Like many of Gonzalez’s collaborators have pointed out, Sinclair mentions the heavy emotions of M83 as one of the project’s central tenets. “It’s very emotionally present,” she says. “It draws things up in you. It’s music that is not afraid to build and start from one place and take you somewhere else. There’s a grandness to it, an epicness that I feel every day when I’m grappling with my life. It’s really powerful music that takes me into the depths of what I’m feeling.”

This emotional presence is even mirrored in Gonzalez himself as we speak. Anytime I ask him a question, he forcefully closes his eyes, as if deeply pondering the weight of question and answer alike. He strikes me as someone who genuinely cares about his art and my interest in it. That care and passion is something he hopes to translate to his new record label, Other Suns, by promoting and championing the musicians he believes in (Fantasy is the label’s inaugural release), and to the stage in the ensuing months of Fantasy’s release. He frequently reiterates how this will be the best M83 live experience yet. Fresh out of rehearsals, he apologizes for any weariness in his voice when he sits down to speak with me.

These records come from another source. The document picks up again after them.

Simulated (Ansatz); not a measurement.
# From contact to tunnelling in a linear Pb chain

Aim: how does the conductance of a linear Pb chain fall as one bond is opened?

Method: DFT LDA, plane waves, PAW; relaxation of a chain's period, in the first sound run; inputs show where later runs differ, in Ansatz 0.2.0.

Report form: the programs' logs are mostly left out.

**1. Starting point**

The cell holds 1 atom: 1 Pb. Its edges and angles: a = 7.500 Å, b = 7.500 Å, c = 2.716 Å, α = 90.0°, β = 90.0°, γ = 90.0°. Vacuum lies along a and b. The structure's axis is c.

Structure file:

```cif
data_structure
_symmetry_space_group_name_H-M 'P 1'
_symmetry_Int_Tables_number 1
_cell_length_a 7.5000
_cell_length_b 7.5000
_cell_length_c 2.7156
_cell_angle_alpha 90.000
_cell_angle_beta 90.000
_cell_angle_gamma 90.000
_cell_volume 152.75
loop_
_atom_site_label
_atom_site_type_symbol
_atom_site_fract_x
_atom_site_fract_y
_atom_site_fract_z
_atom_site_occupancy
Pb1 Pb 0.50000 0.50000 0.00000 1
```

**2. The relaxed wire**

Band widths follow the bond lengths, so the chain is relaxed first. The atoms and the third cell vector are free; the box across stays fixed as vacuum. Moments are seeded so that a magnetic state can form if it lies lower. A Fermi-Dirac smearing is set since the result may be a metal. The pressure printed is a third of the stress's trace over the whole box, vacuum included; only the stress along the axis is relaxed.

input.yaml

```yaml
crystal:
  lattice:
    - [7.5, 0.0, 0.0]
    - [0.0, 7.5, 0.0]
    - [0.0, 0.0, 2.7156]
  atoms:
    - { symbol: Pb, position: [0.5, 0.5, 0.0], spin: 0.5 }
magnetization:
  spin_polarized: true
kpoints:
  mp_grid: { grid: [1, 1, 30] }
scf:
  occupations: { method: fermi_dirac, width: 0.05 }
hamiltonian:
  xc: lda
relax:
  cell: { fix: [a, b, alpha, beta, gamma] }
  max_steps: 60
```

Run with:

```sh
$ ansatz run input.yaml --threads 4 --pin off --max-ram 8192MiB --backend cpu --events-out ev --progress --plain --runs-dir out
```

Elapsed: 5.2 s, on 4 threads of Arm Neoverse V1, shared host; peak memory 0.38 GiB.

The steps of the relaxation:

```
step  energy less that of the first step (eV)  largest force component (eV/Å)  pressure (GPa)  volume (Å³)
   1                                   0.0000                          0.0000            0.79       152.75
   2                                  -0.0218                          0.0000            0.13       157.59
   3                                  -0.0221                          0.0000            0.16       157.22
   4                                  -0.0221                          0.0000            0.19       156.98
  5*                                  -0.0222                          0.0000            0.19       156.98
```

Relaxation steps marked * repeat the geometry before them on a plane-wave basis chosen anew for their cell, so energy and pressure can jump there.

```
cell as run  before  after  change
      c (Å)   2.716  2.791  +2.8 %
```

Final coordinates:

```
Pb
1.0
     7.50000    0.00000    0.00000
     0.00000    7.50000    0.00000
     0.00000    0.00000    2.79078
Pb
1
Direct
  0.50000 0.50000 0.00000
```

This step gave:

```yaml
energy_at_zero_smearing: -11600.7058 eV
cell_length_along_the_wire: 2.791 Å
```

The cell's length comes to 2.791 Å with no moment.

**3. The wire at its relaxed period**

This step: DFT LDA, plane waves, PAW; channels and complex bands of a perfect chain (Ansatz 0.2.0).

“I want to make it great and spectacular and loud and emotional,” he says, listing off each adjective with an undeniable fervor. Gonzalez mentions that he wants this tour to represent the wide gamut of M83’s oeuvre, specifically bringing up Dead Cities as a point of reference. “When was the last time we played something from it,” he asks rhetorically. Now, with nine studio albums under his belt, he has a treasure trove of material to draw from. For a band literally named after a galaxy, it seems inevitable that the Fantasy tour will adopt sufficiently galactic proportions, taking fans on yet another interstellar odyssey.

M83’s music places great emphasis on feeling. Some of the group’s best songs add layer upon layer upon layer, like the Saturdays = Youth centerpiece, “Couleurs,” or the Before the Dawn Heals Us closer, “Lower Your Eyelids to Die with the Sun.” Like the three teenagers in the “Oceans Niagara” music video, listening to M83 makes you want to run alongside the space-time continuum, blasting off into another dimension, to put it lightly. Gonzalez himself feels the same way; when he makes music, “I want to feel like I want to drive fast, I want to run fast, I want to feel like the sound is actually taking over my whole body.” It’s no small feat by any means, but, with each album, M83 transports you to faraway worlds. Fantasy is no anomaly.

When Anthony Gonzalez pops up on my laptop screen, sporting a pink Before the Dawn Heals Us sweatshirt, I’m eager to show him my forearm tattoo of that very same logo. “It looks like we’re matching,” I say, to which he immediately smiles and laughs, giving me his approval (“Nice! Nice!”) before we launch into a discussion of Fantasy. Not to delve into the messy, heavily dangerous parasocial relationships that plague many artist-to-fan interactions these days, but Gonzalez feels like something of a kindred spirit, one whose music has followed me throughout my major life milestones. The first time I heard M83, I was 15 years old, unequivocally the prime age demographic for Gonzalez’s strain of intensely emotional, sentimental art. He penned a song called “Teen Angst,” for example. His song “Graveyard Girl” features a spoken-word bridge, during which the narrator explicitly states her age (“I’m 15 years old, and I already feel it’s too late to live / Don’t you?”), that feels lifted straight out of a John Hughes film.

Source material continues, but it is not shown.